“Such, my angels, is
the role of sex in history”
The Lion in Winter (1968)
Well, someone could certainly write a book (and a heavy tome
it would be) about the role of sex in Hollywood history. Especially when it
comes to the influence libidinal urges have had on casting decisions, the role sex and romantic entanglements have played in the launching and ruination of careers.
During award season, when film industry types enjoy engaging in conspicuously self-serious back-patting sessions about the artistry, bravery, and courage it takes to get their creative visions to the screen...one would assume that all of moviemaking is a meritocracy. That people rise and fall by measure of professional merit, and that all decisions relative to the
making of a motion picture are decisions based on talent and ability exclusively.

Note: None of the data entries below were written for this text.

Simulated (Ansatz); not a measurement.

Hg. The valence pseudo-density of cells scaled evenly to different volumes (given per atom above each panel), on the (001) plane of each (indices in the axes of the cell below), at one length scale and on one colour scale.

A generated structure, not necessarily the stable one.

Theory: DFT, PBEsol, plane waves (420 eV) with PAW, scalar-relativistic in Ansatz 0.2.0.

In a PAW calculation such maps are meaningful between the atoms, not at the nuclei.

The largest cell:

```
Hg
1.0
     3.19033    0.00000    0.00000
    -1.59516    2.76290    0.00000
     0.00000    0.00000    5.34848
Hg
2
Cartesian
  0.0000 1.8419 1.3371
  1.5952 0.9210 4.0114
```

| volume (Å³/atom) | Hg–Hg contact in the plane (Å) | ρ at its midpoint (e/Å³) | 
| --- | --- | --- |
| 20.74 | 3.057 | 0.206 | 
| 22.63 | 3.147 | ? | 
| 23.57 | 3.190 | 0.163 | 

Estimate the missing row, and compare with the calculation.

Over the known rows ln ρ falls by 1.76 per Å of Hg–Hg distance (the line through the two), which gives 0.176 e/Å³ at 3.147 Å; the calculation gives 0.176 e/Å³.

Closer to the truth is that Hollywood is more of insiders club and that a great many decisions—particularly those relative to casting—emanate from below the belt. The Hollywood paradigm has
traditionally been that of a patriarchic boys' club built upon cronyism,
nepotism, and cliques. Its inherent misogyny, racism, and sexism feeding into the
normalizing of a kind of “vertical casting couch” sensibility when it comes to the
relationship between those in power (male producers and directors) and those with relatively little (actresses).
An inevitable phase of these soundstage passions as they blossom into romantic love is when the father-figure/mentor is inspired to star his muse/protégé in
a work of classical literature. Paramount head Robert Evans acquired the rights
to The Great Gatsby for wife Ali
MacGraw before she made a literal getaway with her The Getaway co-star Steve McQueen,
summarily ending both her marriage and her career. Roman Polanski had a dream
of casting wife Sharon Tate as the ruined heroine of Thomas Hardy’s Tess of the d’Urbervilles before her
tragic death.
Director Peter Bogdanovich garnered considerable bad press when, during the making of The Last Picture Show he fell in love with model-turned-screen-ingenue Cybill Shepherd and wound up leaving his then-pregnant wife Polly Platt (the film’s production designer) and their toddler daughter. The flames of Bogdanovich's and Shepherd's already highly-publicized Svengali scandal were further fanned when the director decided to star his lady love as the title character in a movie version of Henry James’ Daisy Miller.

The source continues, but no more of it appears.